Physical Evidence
Confirmed Debris
Verified physical debris recovered from the Indian Ocean coastline
As of mid-2026, more than 30 pieces of debris have been found along the Indian Ocean coastline. Of these, three have been formally confirmed as originating from MH370, and approximately 20 more have been assessed as "almost certainly" or "very likely" from the aircraft. The geographic distribution of all confirmed pieces is consistent with a crash in the southern Indian Ocean and subsequent drift modelling by CSIRO.
No human remains have been formally recovered or identified.
What the Debris Tells Us
Confirmed by drift modelling
CSIRO's David Griffin ran drift simulations backwards from the recovery locations to estimate where MH370 entered the water. All simulations converge on the southern Indian Ocean 7th arc — strongly corroborating the Inmarsat satellite data.

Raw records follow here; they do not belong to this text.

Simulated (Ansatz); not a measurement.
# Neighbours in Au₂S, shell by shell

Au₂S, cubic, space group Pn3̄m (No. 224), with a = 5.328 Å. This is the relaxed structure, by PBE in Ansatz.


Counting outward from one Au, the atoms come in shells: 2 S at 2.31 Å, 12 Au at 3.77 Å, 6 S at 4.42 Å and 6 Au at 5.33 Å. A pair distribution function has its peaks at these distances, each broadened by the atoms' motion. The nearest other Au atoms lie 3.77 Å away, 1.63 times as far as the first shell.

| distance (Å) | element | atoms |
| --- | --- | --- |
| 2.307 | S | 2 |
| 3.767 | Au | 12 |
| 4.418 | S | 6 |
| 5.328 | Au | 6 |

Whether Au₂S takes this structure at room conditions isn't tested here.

High-speed impact, not controlled ditching
Forensic examination of the flaperon and outboard flap shows they were not set in a landing configuration. The fracture and stress patterns indicate a high-speed, high-energy impact with the water surface — not a controlled landing or deliberate ditching.
No black boxes recovered
The flight data recorder and cockpit voice recorder have not been found. Without them, the events in the cockpit remain unknown. The recorders are believed to be with the main aircraft wreckage on the seabed.